Greenberg Statement on Urban Renewal
Press Release
December 15, 1967
Cite this item
-
Press Releases, Volume 5. Greenberg Statement on Urban Renewal, 1967. 65dcfc57-b892-ee11-be37-00224827e97b. LDF Archives, Thurgood Marshall Institute. https://ldfrecollection.org/archives/archives-search/archives-item/e6d1ef1e-9435-4c42-9c91-79e72a374dc4/greenberg-statement-on-urban-renewal. Accessed November 25, 2025.
Copied!
Statement by Jack Greenberg, Director-Counsel, NAACP Legal Defense & Educational Fund, Inc.
December 15, 1967
Today's action raises the issue of whether the vast power of
the federal government to reshape American cities is to be used for
the benefit of the poor. Too often, urban renewal has been used as
"Negro removal." If successful, this case will provide a weapon to
combat such misuse in hundreds of projects across the country.

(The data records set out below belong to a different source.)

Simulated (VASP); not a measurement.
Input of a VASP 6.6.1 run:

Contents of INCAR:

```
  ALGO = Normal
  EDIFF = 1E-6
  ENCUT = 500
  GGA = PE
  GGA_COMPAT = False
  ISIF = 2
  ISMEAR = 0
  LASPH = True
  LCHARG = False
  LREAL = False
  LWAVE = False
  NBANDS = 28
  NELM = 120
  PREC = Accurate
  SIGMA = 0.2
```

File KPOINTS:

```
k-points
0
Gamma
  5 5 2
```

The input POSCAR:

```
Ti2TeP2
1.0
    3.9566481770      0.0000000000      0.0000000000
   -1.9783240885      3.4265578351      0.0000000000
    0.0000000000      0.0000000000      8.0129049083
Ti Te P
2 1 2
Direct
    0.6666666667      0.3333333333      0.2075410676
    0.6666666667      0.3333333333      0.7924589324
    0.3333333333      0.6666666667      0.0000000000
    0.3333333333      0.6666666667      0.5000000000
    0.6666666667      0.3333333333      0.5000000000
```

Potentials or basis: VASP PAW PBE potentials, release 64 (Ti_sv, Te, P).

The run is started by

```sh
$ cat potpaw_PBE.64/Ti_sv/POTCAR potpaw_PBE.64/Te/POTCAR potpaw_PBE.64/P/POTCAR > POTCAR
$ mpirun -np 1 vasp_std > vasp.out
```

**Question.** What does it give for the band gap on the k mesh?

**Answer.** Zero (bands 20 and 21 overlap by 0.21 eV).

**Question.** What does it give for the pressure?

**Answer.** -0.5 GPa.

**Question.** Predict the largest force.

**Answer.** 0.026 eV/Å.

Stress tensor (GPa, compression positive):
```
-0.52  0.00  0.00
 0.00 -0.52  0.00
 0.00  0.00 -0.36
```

The urban renewal plan attacked today would build housing at rents
beyond the financial means of low-income Negro and Japanese presently
Occupying the area. This would remove poor Negroes and Japanese from
a San Francisco neighborhood which has long been their home, forcing
them to move into substandard segregated housing elsewhere. This
action is brought against the Secretary of the U.S. Department of
Housing and Urban Development because it is his responsibility to
approve and finance only those urban renewal projects which conform
to the national goal of providing decent homes for all Americans.
This project, unfortunately, like many others, is designed to provide
decent homes for only those Americans who are already privileged.